Once crime's nursery, Madangir now its HQ [Delhi] [Times of India]
(Times of India Via Acquire Media NewsEdge) NEW DELHI: For the cops of south Delhi, Madangir is a hotspot for criminals. For many pickpockets, bag-lifters, bank robbers and extortionists-the resettlement colony in southeast Delhi is both home and workstation. Even the masterminds of the sensational Lajpat Nagar cash robbery in January this year lived in this colony teeming with the city's vast marginalized.

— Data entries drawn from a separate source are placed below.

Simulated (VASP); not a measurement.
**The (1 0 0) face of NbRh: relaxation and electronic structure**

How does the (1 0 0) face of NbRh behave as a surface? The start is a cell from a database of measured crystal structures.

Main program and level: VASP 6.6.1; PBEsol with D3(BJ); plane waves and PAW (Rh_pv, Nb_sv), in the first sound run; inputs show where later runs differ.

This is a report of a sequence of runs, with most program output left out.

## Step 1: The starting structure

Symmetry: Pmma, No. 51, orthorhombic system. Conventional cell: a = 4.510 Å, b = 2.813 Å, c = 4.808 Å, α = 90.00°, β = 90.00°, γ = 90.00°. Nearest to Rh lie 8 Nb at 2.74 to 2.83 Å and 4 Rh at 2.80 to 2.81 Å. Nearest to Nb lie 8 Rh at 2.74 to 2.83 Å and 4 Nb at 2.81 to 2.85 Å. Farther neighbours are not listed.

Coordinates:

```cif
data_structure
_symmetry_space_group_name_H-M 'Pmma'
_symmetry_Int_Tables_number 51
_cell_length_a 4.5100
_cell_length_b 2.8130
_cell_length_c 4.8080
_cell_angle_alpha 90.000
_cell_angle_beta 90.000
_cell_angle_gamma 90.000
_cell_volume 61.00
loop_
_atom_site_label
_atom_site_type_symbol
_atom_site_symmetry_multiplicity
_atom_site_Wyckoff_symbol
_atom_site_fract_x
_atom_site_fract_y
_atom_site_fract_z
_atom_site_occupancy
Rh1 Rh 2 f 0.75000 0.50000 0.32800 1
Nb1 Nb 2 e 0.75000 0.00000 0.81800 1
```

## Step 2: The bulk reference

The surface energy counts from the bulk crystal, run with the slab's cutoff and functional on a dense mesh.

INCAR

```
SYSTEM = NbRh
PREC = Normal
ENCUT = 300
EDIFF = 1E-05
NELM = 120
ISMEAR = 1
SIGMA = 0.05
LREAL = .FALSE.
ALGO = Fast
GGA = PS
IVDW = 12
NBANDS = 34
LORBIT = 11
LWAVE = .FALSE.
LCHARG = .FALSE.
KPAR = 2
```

Police sources say Madangir is now the playing field of at least six organized gangs; each with around 20-30 men in their ranks. What makes them more disturbing, even sinister, is their regular use of teenagers for crime. "They are very organized. Before they are employed, the teenagers are screened by gang leaders. Many of them are on their payrolls. If someone goes to jail, the gang funds his bail, expenses in jail and also supports his family," says a police officer.
"Juveniles are preferred because they get lesser sentences. Most of them are not known to the police. That's because, as per law, the cops can't maintain their database," revealed a senior inspector formerly associated with southern range. Several teenagers find the opportunity attractive because they get cash, clout and identity
Some of the alleged crimelords of Madangir are: Lajpat Nagar robbery kingpin Shakti Naidu, dossier holders Ravi Gangwal and Vijay Khatik, both controlling their operation from jail through juniors, Deva, allegedly the boss of Sachin who was brutally knifed in broad daylight on Wednesday, Shakil, Rohit, Yaqub and Sunny. Most teenagers involved in crime allegedly work for Gangwal, Naidu and Khatik.
The patterns of crime have changed over the years, says a well-informed inspector. "The crimes and the criminals in Madangir have evolved over the years. We had set up an office with special staff to control crime there. Along with Sangam Vihar and Dakshinpuri, it used to be the hub of pickpockets who operated in the DTC buses and controlled operations in south Delhi," he says.
With the arrival of buses with automatic doors, business dipped. Now pickpockets could not escape with ease after committing a crime. "Many of them graduated to crimes like robberies and snatching. Since several groups took to crime, the rivalry paved way for murders and gang wars," an officer said.
Some gang leaders then moved to real estate, including settling property disputes. The lower ranks started roping in juveniles and teenagers to execute the crimes and remain "rich and relevant". Jewellers dealing with stolen goods popped up in the area.
By now, several criminals had developed links with weapons suppliers from Meerut. Sources in the crime branch say, the gangs of Madangir even have a "weapon on phone" facility where they deliver arms to any part of the city after receiving an order on phone.
Cops also feel that the association of teenagers with criminal gangs is also closely linked to poverty, poor quality of education - TOI didn't find a single good school in the area - and lack of social awareness.
Often a twist of circumstance forces them to enter a life of crime. "Early last year, my daughter was being harassed by some youths on his way to school. When my elder son got to know, he asked them not to harass his sister but was thrashed. He later made friends with a local group and beat them up. But it did not stop there. He was arrested on July 31 last year under Arms Act and attempt to murder," says the father of a 19-year-old youth who was nabbed with two others by Ambedkar Nagar police for possessing several firearms and firing at cops.
The shopkeepers in the area are fed up of these gangs. "They have become a threat to traders. A large number of street vendors shell out money to put up there stalls. The criminals disappear when the police patrol comes here but are back once the cops are gone," said a member of a local traders' association.
Another trader, who did not wish to be named, says, "It was for a reason that people did not intervene when Sachin was being attacked. These fights have become everyday affairs. People are scared and want the police to crack whip on them."
Residents and cops also point out that few Delhi Police's initiatives such as Yuva have been implemented in this locality. "If the police help in keeping the youths engaged, the residents can also find ways to help them. The situation might change then. Good schools, employment opportunities and strict patrolling are equally important," says a resident.